SACDOT head, Ron Vicari gave a very interesting presentation at the Howe Park meeting. He said Sacramento County has a $6.2 Billion  road network, most of which has poor pavement - a "Pavement Condition Index" or PCI of 48 out of 100 - with a deferred maintenance backlog of almost $1 Billion. For comparison, he said Tulare County has a PCI of 64, Lake County has a PCI of 36 and San Bernardino County has a PCI of 85. District 3 has a PCI 5 points below the County average. Roads in the cities of Elk Grove and Folsom are in the mid-to-high 70s. The City of Citrus Heights, with a development history a lot like our community's (suburban, post WWII, 1960's, etc.) has a PCI 10 points better than District 3's unincorporated areas. And, as Citrus Heights City Councilmember Brett Daniels pointed out during the meeting, Citrus Heights is almost done with its 25-year alimony payments to Sacramento County of $6.5 Million. Mr. Vicari hastened to add that sustained investments of more than $50 Million/year will only maintain the poor status of our pavement. The County would need to spend more than $70 MIllion/year to get to a PCI of 70.

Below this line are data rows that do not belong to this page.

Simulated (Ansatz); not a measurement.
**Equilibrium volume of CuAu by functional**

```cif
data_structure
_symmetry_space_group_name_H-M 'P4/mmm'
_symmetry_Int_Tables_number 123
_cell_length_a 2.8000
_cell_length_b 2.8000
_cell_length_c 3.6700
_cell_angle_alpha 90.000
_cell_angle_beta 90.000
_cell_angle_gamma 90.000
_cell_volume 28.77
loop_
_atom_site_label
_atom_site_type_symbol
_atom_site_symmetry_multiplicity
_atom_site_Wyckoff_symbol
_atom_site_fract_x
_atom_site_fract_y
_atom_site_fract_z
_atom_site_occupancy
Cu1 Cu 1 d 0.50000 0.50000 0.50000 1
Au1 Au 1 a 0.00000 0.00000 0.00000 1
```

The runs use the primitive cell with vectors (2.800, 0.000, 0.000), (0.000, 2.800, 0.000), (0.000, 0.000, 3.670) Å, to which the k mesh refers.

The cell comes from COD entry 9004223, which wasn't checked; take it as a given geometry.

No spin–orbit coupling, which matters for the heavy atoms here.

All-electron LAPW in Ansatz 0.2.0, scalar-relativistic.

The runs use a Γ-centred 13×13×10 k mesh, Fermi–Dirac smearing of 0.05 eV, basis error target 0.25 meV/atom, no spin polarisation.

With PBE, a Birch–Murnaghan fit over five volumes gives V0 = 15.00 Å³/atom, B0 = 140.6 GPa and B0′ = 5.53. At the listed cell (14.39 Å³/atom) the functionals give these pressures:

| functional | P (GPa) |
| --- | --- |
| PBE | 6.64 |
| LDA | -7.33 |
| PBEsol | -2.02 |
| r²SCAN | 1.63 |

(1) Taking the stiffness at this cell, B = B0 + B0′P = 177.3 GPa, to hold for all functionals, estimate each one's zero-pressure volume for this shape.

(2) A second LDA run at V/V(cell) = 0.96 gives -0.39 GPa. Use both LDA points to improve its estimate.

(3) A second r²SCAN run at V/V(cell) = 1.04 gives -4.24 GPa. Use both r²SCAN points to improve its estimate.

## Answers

Supervisor Desmond and Mr. Vicari said County's roads have been suffering for a long time. They pointed out that SACOG, the intergovernmental agency that distributes state and federal transportation funding within our region, has been distributing the money in ways that have deprived Sacramento County. The staed and federal funding is largely derived from taxes on sales of motor vehicle fuel. Within the SACOG region, the vast majority of such gas tax revenues (80%) come from highly-populated Sacramento County. But Sacramento County doesn't get a fair return. The Supervisor urged attendees to get to know SACOG and to start putting oln the pressure to get more of the dollars from Sacramento County returned to Sacramento County. In a dialog with the audience, there was discussion of SACOG's preference for "complete streets" that reduce roadway lanes, add sidewalks and bike lanes  and beautify ugly streets with landscaping. As obvious as those improvements would be at making an area better, the cost of such projects is extraordinarily high. Meanwhile, not attending to bad pavement means the costs of fixing pavement go way up if a roadway has to be removed and replaces vs. overlaid.

The meeting touched on other aspects of our transportation infrastructure as well. The audience questioned the potholes-and-speed-bumps approach to managing the roadways and suggested that people will be convice things are getting better when roads like Watt Avenue are finally repaired. Mention was made of our sidewalk gaps, the inadequate nature of the narrow, rolled-curb sidewalks in the few places we have sidewalks, our lack of safe bike routes and our poor transit service. To his credit, Supervisor Desmond said he was re-directing some sidewalk funds to give a higher priority to filling in the sidewalk gaps. But perhaps more significantly, he told the audience that much of the overall problem can be traced to the structure of our local government. The County has 1 Supervisor to speak up for the needs of 350,000 constituents, whereas the City of Citrus Heights has 5 elected officials that tend to the needs of 85,000 constituents.

There were also posters about the planned paving projects and bridge repair projects. Mr. Vicari's presentation was made available as a handout. In concluding remarks, he said though the existing budget of $30 Million remains insufficient, he is pleased that the County Executive and the Board of Supervisors have recently allocated additional funds to deal with the deferred maintenance backlog. He made it clear, though, that SACOG has to shift its priorities so more regional funding will go towards fixing the pavement problems. The overall impression of this meeting was that the County is taking a far different approach than was explained to us in 2017 under the last regime. Supervisor Desmond does seem to want a better deal for unincorporated areas.